Obama has admitted in his Atlantic magazine interview with Jeffrey Goldberg that the Libyan operation was not handled well.  Goldberg writes:

But Obama says today of the intervention, “It didn’t work.” The U.S., he believes, planned the Libya operation carefully—and yet the country is still a disaster….

“So we actually executed this plan as well as I could have expected: We got a UN mandate, we built a coalition, it cost us $1 billion—which, when it comes to military operations, is very cheap. We averted large-scale civilian casualties, we prevented what almost surely would have been a prolonged and bloody civil conflict. And despite all that, Libya is a mess.”
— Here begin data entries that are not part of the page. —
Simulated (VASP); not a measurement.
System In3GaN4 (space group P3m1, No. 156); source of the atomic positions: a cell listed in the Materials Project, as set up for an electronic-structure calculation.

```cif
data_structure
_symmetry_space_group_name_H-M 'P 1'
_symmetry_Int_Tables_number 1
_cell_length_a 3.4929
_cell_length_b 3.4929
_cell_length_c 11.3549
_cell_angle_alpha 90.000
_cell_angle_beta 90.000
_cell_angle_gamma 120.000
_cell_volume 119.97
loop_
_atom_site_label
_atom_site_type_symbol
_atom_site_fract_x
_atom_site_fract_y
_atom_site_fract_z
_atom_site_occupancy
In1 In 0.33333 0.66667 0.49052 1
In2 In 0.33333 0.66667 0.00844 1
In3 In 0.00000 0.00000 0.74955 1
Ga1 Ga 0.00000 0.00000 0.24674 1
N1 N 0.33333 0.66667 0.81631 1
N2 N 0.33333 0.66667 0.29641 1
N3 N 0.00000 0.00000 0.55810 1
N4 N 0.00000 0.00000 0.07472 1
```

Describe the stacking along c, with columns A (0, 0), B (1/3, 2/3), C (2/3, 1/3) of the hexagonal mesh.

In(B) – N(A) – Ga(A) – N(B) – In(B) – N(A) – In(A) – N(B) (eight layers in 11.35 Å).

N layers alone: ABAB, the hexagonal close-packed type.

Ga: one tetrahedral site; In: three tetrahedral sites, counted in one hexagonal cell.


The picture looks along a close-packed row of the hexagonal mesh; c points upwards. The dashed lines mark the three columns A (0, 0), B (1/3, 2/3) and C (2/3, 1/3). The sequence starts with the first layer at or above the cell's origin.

From these accounts, it appears that Hillary’s mistake in Libya was not her reaction to the rebel attack on the US Embassy and CIA facility in Benghazi, but rather her failed strategic leadership in the whole Libyan fiasco.  Somebody, ideally Hillary, should have said at the very beginning, “This is not going to work.”  There were no government institutions to take over after Qaddafi, and the Libyan people were riven by tribal loyalties.  To maintain himself in power, Qaddafi had tried to keep any challenging group from consolidating power, and he had succeeded. 

Perhaps events undercut the Foreign Policy article’s thesis that at some point the administration made a conscious decision to change the mission to protect population into a mission to remove Qaddafi.  Perhaps if there had been such a definite decision, the dangers of that new course of action to kill Qaddafi would have been weighed more carefully.  Was the failure of the Libyan intervention due to a poor decision or to the failure to make a decision, just to go with the flow after the operation started?  In any case, Hillary bears significant blame. 



Thursday, March 10, 2016

Encryption and the Fourth Amendment

Apple should be willing to help the US government access information on the iPhones of terrorists and other criminals.  I do not think that anyone living under a democratic government has an absolute right to inviolable privacy.  If someone’s home is subject to a search warrant issued by a proper judicial process, his other possessions should also be subject to search when properly approved.  Apple refuses toallow any search and seizure, even when there is probable cause as determined by a court of law.  While the Fourth Amendment is explicitly a protection against unreasonable searches and seizures, the implication is that the government should be allowed to carry out searches and seizures when there is probable cause. 

I think that some of the technical objections to  requiring breakable encryption on private phones could be overcome by requiring that decrypting the information could be done only by physically connecting to the phone.  This could mean that some sophisticated decryption device would have to be connected to an iPhone through a lightning cable, for example.  There might be some difficulty enforcing this physical requirement, but smart people should be able to do it.  It would mean that your phone could not be hacked from China or Russia, or even by American law enforcement while you are walking down the street with it.  Presumably experts could set up the connection protocol so that the phone would sense whether the decryption device was directly connected to the phone, and not connected through the Internet or iTunes. 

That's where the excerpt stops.